Ever been to Jones Hall for a concert or seen The Nutcracker at Christmastime there? Its namesake, Jesse Jones, while not a native Texan, arrived in the Lone Star State at age 24 and left an imprint on Houston like no other citizen before or since. Instrumental in building the Houston Ship Channel, surrounding wharves and piers to create an international port, ownership of the Houston Chronicle, and the city’s largest radio stations, Jones sculpted Houston’s industry and skyline and enlivened and funded its art institutions, universities, and health care centers, not as a tycoon, but more of a grandfather to the city of Houston. He gave almost everything to Houston Endowment, a foundation instrumental in helping improve the lives of the people of greater Houston. Most notably, he went to Washington as an appointed official and provided the pragmatic leadership that salvaged capitalism during the Great Depression and militarized industry in time to fight and win World War II.
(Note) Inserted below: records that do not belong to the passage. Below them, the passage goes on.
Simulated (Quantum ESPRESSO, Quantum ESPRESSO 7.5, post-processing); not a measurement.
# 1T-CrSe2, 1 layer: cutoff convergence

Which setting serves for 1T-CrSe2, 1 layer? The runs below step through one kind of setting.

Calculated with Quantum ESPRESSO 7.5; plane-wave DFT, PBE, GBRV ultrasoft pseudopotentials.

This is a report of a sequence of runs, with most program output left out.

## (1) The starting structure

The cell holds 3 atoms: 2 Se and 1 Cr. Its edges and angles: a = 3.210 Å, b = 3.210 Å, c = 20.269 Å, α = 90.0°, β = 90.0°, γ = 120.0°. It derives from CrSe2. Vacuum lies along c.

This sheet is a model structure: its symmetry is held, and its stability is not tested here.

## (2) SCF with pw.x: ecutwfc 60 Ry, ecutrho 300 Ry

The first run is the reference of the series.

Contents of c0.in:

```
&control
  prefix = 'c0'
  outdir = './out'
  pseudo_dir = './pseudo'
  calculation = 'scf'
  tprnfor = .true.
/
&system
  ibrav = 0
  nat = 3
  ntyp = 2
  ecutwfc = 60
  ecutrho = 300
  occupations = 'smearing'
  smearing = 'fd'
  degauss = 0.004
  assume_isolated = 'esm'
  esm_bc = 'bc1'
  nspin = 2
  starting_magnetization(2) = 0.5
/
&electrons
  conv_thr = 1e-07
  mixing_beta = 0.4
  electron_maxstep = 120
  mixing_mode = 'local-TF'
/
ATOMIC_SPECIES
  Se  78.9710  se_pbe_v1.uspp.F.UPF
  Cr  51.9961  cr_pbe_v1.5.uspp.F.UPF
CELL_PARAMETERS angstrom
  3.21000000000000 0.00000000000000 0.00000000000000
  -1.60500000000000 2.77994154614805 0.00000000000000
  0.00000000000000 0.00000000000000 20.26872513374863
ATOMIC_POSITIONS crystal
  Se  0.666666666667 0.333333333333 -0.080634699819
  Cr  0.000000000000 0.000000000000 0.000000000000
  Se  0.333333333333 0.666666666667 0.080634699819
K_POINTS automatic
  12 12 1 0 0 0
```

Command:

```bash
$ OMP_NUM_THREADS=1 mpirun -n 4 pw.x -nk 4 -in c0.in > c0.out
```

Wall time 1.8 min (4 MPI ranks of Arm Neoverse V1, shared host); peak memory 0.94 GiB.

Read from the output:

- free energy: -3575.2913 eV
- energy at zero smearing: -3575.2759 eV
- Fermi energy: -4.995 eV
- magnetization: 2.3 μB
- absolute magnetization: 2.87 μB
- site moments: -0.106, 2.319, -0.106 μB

The Eddie, as mentioned on page 8, is an annual surf contest on the North Shore; very famous. Eddie Aikau was a lifeguard and legendary Hawaiian surfer who saved over 500 lives. He was lost paddling from a leaking canoe originally headed to Molokai, but he tried paddling on his surfboard, sans lifevest to make better time, to Lanai to get help for the rest of the boat crew. Everyone was rescued, but Eddie was never found. His heroics then and as a lifeguard spawned a phrase, Eddie Would Go, because he wouldn’t hesitate to venture into any kind of situation to help someone.
Did you know the only item inside the Gold Ball Atop a Flagpole is the bolt that attaches the ball to the rest of the pole? No razor blade, pistol, ammunition, matches, or pennies, but the myths and stories endure, fiercely defended.